Before you start building your process, there are a few things to think about:

  • What is the final goal of your process?
  • How will the process access data?

For a diagram that explains the different editors and views available to you in the Design Studio see Navigating the Design Studio.

What is the goal of the new process?

In this example the local library wants to develop a sample process. The library wants to receive book availability inquiries, acknowledge the receipt of the inquiry, determine if the book is available, send notice to the customer, verify the validity of the customer's library card, and finally, notify the customer where he can pick up his book.

bpel process diagram

The library needs one process to handle this same interaction over and over again.

What happens if a library card has expired? During the execution of the process, some activities may need to be reversed and a different notice sent to the customer. Fortunately, BPEL provides activities and techniques, such as correlation, compensation, and fault and event handling to deal with these situations.

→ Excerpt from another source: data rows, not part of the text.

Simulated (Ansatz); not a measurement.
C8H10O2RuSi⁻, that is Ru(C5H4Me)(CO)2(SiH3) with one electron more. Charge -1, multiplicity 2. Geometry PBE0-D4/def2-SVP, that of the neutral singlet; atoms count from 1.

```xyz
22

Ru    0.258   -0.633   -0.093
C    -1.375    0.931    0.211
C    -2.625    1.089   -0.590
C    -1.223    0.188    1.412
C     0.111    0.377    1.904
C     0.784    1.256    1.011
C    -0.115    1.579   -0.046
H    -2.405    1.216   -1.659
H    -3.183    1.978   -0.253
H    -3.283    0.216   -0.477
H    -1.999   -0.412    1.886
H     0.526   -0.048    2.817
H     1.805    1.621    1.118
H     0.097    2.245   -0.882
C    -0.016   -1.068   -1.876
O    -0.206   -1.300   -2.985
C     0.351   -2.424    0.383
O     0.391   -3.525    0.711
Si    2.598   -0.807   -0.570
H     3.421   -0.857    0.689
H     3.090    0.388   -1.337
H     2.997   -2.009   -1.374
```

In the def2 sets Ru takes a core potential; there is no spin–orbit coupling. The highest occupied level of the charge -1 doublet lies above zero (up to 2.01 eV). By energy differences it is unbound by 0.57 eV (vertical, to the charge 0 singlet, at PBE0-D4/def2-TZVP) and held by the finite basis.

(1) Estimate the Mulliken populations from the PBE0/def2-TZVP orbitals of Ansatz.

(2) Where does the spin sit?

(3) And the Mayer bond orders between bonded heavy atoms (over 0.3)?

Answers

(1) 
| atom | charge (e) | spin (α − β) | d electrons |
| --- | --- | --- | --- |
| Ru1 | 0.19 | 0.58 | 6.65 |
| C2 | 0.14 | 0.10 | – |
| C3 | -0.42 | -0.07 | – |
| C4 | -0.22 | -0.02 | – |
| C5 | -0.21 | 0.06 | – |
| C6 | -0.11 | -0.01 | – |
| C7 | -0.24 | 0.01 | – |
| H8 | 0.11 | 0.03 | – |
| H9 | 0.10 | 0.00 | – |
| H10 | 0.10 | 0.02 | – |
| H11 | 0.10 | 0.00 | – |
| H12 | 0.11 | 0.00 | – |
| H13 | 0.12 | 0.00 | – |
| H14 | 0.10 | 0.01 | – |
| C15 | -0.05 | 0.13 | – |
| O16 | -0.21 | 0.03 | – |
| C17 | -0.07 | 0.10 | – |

How will the process access data?

In order to take multiple services and orchestrate them into one composite service you will need to import the services that access the necessary data. There are two basic ways of looking at a process; top-down or bottom-up.

  • Top-down— In a top-down process you first design the process by dropping BPEL activities from the Palette and creating links between them. The second step is to provide all the information needed to bind the activities to an implementation, and then add the decision-making to make the design a working process.
  • Bottom-up— In this technique you use the available definitions of the implementation when you begin process creation.